FORT LESLEY J. MCNAIR, D.C. (Army News Service, March 2, 2011) -- After seven months of additional investigation, the U.S. Army has charged Pfc. Bradley E. Manning with 22 additional charges.

The charges allege that as a military intelligence analyst, Manning aided the enemy by unlawfully downloading classified information from government computers, improperly storing it, and transmitting it for public release and use by the enemy.

Manning was assigned to a support battalion with the 2nd Brigade Combat Team, 10th Mountain Division, based at Forward Operating Base Hammer, Iraq. There he allegedly downloaded thousands of classified military and State Department documents and sent them to Wiki Leaks.

He was originally charged July 5 with violations of the Uniformed Code of Military Justice, or UCMJ, Articles 92 and 134 for "transferring classified data onto his personal computer and adding unauthorized software to a classified computer system." He was also charged with "communicating, transmitting and delivering national defense information to an unauthorized source and disclosing classified information."

Over the last several months, the U.S. Army Criminal Investigation Command and other agencies have been involved in his investigation, and officials said it is still ongoing.

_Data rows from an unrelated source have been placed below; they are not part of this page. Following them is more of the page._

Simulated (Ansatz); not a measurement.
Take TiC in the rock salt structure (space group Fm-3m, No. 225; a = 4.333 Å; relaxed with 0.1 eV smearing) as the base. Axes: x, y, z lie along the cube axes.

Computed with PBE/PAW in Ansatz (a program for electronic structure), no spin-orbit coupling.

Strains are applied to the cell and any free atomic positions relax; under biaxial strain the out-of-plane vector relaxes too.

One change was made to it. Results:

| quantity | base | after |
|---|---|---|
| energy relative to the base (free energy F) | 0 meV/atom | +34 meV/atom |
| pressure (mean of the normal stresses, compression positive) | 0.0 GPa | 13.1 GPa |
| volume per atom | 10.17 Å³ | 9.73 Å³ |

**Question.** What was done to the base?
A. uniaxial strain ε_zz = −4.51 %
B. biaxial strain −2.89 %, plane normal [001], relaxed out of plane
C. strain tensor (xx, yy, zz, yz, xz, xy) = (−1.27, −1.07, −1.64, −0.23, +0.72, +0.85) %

"The new charges more accurately reflect the broad scope of the crimes that Private First Class Manning is accused of committing," said Capt. John Haberland, a legal spokesperson for U.S. Army Military District of Washington. "The new charges will not affect Private First Class Manning's right to a speedy trial or his pretrial confinement," he added.

On March 1, the commander, U.S. Army Headquarters Command Battalion, preferred the following specific charges:

- Aiding the enemy in violation of Article 104, Uniformed Code of Military Justice
- 16 specifications under Article 134, UCMJ.
- Wrongfully causing intelligence to be published on the Internet, knowing that it is accessible to the enemy (one specification)
- Theft of public property or records, in violation of 18 United States Code 641 (five specifications)
- Transmitting Defense information, in violation of 18 U.S.C. 793(e) (eight specifications)
- Fraud and related activity in connection with computers in violation of 18 U.S.C. 1030(a)(1) (two specifications)
- Five specifications in violation of Article 92, UCMJ, for violating Army Regulations 25-2 "Information Assurance" and 380-5 "Department of the Army Information Security Program."

The charge of aiding the enemy under Article 104 is a capital offense; however, the prosecution team for the United States has notified the defense that the prosecution will not recommend the death penalty to the convening authority, Maj. Gen. Karl R. Horst, commanding general, U.S. Army Military District of Washington.

Under the UCMJ, the convening authority ultimately decides what charges to refer to court-martial, and whether to seek the death penalty if Article 104 is referred. Therefore, if convicted of all charges, Manning would face a maximum punishment of reduction to the lowest enlisted pay grade, E-1; total forfeiture of all pay and allowances; confinement for life; and a dishonorable discharge.

At the request of Manning's defense attorneys, the trial proceedings have been delayed since July 12, 2010, pending the results of a defense-requested inquiry into Manning's mental capacity and responsibility pursuant to Rule for Courts-Martial 706.

Depending on the results of the R.C.M. 706 board, an Article 32 hearing may follow. An Article 32 hearing is the civilian equivalent of a grand jury, with additional rights afforded to the accused.

Manning remains confined in the Marine Corps Base Quantico Brig in Quantico, Va. He was notified of the additional charges in person during a command visit today. Despite his pretrial confinement, Manning is presumed innocent until proven guilty, and officials said the Army is committed to ensuring the continued safety and well-being of Manning while in pretrial confinement.